A crackling fire danced in the Cordova Public Library’s copper-accented fireplace as wind and rain battered the walls outside.
The community library has been a staple in Cordova since its start as a reading room at the Red Dragon in 1909, when a fireplace similarly warmed folks gathered there to read.
According to collections from the Cordova Historical Society, Rev. Eustace Ziegler thought it was important to offer the men working on the Copper River and Northwest Railway proper recreational opportunities. That led to the creation of an informal lending library in the clubhouse.
“A fireplace in the center of the room was kept burning for cheer,” Ziegler said.

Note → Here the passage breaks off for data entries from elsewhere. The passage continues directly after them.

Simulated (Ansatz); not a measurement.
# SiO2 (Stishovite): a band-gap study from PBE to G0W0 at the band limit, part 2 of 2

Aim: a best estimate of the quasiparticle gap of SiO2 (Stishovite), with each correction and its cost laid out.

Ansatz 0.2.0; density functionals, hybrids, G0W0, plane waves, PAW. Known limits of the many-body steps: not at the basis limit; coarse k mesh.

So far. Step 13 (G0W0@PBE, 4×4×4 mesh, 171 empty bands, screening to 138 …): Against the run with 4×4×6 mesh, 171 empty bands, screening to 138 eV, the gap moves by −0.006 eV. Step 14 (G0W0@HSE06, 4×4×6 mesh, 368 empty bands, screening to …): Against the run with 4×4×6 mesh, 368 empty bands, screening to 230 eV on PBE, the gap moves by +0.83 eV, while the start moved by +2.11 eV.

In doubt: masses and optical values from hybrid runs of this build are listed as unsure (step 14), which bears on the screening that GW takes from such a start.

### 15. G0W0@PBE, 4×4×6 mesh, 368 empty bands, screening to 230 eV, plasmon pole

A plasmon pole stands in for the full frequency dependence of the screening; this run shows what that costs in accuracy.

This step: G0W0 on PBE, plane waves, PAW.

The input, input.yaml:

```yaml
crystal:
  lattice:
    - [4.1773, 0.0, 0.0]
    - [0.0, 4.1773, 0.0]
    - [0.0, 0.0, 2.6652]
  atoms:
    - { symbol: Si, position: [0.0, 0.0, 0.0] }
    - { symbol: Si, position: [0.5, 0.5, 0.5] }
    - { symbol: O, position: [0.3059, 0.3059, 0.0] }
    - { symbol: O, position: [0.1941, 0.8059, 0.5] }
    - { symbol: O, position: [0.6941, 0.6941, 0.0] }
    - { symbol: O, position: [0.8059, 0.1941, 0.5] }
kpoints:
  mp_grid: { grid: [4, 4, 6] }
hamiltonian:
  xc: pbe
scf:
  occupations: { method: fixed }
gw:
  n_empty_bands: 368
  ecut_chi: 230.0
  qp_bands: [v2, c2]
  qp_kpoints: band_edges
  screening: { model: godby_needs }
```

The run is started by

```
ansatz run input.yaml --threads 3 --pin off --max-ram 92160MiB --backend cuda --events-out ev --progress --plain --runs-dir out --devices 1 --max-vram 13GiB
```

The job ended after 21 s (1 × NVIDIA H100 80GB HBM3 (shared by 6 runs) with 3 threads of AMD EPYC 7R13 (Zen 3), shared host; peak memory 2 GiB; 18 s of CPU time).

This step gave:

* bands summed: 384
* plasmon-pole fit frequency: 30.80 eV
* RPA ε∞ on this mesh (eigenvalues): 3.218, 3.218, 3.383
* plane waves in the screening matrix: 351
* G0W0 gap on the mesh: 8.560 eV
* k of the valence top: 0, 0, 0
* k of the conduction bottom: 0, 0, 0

In June 1925, the women’s guild of St. George’s Episcopal Church opened the book collection to the public, creating Cordova’s first public library. The library occupied the Adams building and then the Windsor Hotel before moving to the Centennial Building in 1971.
In November 2015, Cordovans formed a book brigade from the Centennial Building to the library’s new location within the Cordova Center, passing books by hand across the street and into the facility.
Museum and library director Cathy Sherman recalled children helping to bring wagons of books into new library as well.
Today, wood-carved salmon accent the walls throughout the library. A children’s room features games, books and playful orcas decorating the ceiling. Rows upon rows of books, magazines and newspapers line the main section of the library. Coffee and refreshments rest on a cart for the library’s Mug-Up program.
“It’s just the perfect place to sit or read,” Sherman said.
Mug-Up, formerly Seniors & Books, takes place from 10:30-11:30 a.m. on the last Tuesday of every month, and is geared toward adults. The winter program runs through April.
Adults come to chat, do brain games and receive help downloading audio books to devices, as well as other technology needs, explained Sherman.
Mug-Up provides a relaxing and quiet time at the library.
Mug-Up is just one program of many that the library offers. Others include Teen Art, After School Art, Sunday Afternoon Movies, Little Ones at Storytime and the Knit Lit Book Club.
On Oct. 31, the Friends of the Library will sponsor and buy books to give away to children during Trick-or-Treat for Books on Halloween in lieu of candy.
Friends of the Library, a group created to support the library, is open to all.
The library also features a “for sale” section where people can purchase books for 25 cents or fill a grocery bag for one dollar. Proceeds go to the Friends of the Library.
The library also offers the Alaska Digital Library, for downloading the application to load electronic books and music.
On Sunday’s librarian Alec Christopher makes free popcorn for “Sunday Afternoon Movies” from noon to 5 p.m. The event is open to all and people are free to pick a movie of their choice from the library’s collection to be shown. The program is first come, first serve.
On Sept. 25, people gathered around the fireplace for the Knit Lit Cordova Public Library Book Club. Tea and refreshments were offered, while book club members knit and crocheted.
The library’s book club was formed on April 25, 2017 by youth services librarian Anna Hernandez and Terri Stavig who wanted to incorporate knitting into library programs.
“I really wanted to have a book club for the library,” Hernandez said.
The book club meets on the last Tuesday of every month at 7 p.m. by the fireplace. The back door will be open for those who arrive after 8 p.m., when the library closes. People are welcome to join the club at any time and don’t have to have read or finished the book. Hernandez and Stavig emphasized the importance of keeping the book club “low key and relaxing”.
Books are chosen at random or based off of suggestions from members.
On the second Tuesday of every month, the group decides on a movie and will watch it with lights on to allow light for knitting.
Stavig made an authentic potato peel pie for the group, withholding from using any modern appliances, for the night they watched “The Guernsey Literary and Potato Peel Pie Society.”
“I was excited because I love books, I love knitting, I love the fireplace at the library and I’ve really enjoyed being a part of the book club,” said Angela Butler, who began attending this summer. “We tend to be an audio book club and that is how I’ve consumed literature for the last 10 years and that way I can knit or clean … so it’s perfect for me.”